Regardless of arguments as to its cause, climate change is real and its negative effects on health and the environment are evident. And although there exist legal directives that certain businesses must meet to increase energy efficiency and reduce carbon emissions, which draw both compliance and resistance, force has not been the only driver in changing behavior. In fact, physical, social, environmental, and market factors have become very motivating rationales for sustainable practices – especially in the real estate industry.

Depending upon location, 21st century real estate ownership and development demands application of various methods of planning and construction, as well as financing. One of the proven means of achieving energy efficiency in developing and redeveloping commercial properties has been the Commercial Property Assessed Clean Energy program, commonly known as "C-PACE."

What is C-PACE?

PACE is a tax assessment-based financing mechanism that provides long-term funding for energy efficient improvements to property, as well as renewable energy and water conservation projects. (While PACE financing may be applied to both commercial and residential properties, this update focuses only on commercial properties – i.e. C-PACE). While PACE is a national program, it is applied and administered state-by-state. To date, 38 states and the District of Columbia have passed PACE legislation, 28 of which have active programs.

C-PACE financing is commonly used to provide up-front capital for an existing property, or as part of the capital stack in connection with an acquisition and development project.

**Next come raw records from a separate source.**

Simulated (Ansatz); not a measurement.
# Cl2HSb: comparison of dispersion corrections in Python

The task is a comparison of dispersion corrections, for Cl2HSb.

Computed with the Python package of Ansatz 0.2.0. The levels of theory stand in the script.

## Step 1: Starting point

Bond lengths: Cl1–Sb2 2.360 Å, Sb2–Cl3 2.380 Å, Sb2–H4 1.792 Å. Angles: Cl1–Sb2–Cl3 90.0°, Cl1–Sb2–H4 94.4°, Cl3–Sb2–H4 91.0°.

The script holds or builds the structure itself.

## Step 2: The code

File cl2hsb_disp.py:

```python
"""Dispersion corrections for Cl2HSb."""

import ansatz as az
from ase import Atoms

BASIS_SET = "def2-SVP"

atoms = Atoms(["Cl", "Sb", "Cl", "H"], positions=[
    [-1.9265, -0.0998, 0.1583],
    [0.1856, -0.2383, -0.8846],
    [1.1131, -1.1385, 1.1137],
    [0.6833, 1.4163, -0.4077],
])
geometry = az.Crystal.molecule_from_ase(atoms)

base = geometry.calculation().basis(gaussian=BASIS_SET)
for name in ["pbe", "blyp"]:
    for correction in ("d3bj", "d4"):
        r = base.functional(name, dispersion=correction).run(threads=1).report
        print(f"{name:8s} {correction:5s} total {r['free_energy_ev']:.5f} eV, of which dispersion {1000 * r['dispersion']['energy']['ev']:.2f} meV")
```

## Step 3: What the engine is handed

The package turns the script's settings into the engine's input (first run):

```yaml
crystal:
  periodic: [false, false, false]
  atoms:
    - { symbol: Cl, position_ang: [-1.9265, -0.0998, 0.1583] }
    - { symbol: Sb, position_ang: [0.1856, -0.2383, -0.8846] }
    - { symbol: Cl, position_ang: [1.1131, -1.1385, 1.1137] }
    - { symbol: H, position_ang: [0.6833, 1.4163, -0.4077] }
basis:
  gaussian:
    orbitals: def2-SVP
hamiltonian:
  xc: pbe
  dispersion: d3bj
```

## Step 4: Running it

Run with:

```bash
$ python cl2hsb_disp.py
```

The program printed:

For example, in Ohio, PACE financing may be used for:

  • Energy efficiency improvements, such as:
    • HVAC
    • lighting
    • roofs
    • windows
    • doors
    • building envelope
    • insulation
    • any other energy efficiency technologies, products, and activities that reduce or support the reduction of energy consumption, allow for the reduction in demand, or support the production of clean, renewable energy
  • Alternative energy improvements, such as:
    • solar photovoltaic project
    • solar thermal project
    • geothermal project
    • wind, biomass, or gasification facility

How does it work?

PACE programs are structured as a cooperative arrangement between the property owner, a lender, a local government entity (such as a municipality or a township) and a specifically-created energy special improvement district (ESID). The ESID authority and the property owner plan the project, the lender and property owner negotiate the terms of improvement financing, and the financing closes. At closing, 100% of the C-PACE proceeds are deposited into escrow, which will be disbursed as costs are incurred – similar to a construction loan. The special assessment is then added to the property tax bill and the taxing authority will assign its rights to the payments to the ESID lender.

If a current special assessment is not paid when due, a lien is placed on the property for the unpaid amount. The special assessment lien has the same priority as a property tax lien for general taxes – i.e., it has first priority. As with general property tax liens, it is the property, not the property owner itself, that is subject to liability for the payback amount.

What are the benefits?

The main benefits of the C-PACE program are:

  • Establishment of energy-efficient buildings that reduce operating costs
  • Minimal upfront cost for property owner
  • Financing can cover 100% of project costs (both hard and soft)
  • Funding is provided up front
  • Payback terms typically range from 10 to 20 years (but not in excess of the improvements' useful life)
  • The financing is not a loan – the cost is paid back by way of a special assessment on the property tax bill (i.e., "property assessed")
  • Annual energy savings for a project usually exceed the annual assessment payment, so the property owner is typically cash flow-positive immediately
  • The property owner is not personally liable for payback
  • PACE improvements will likely increase property value
  • Leases may pass-through the special assessments to tenants
  • The special assessments run with the property upon transfer

C-PACE financing will not make sense for all projects; however, owners and developers owe it to themselves to consider its use.

The content of this article is intended to provide a general guide to the subject matter. Specialist advice should be sought about your specific circumstances.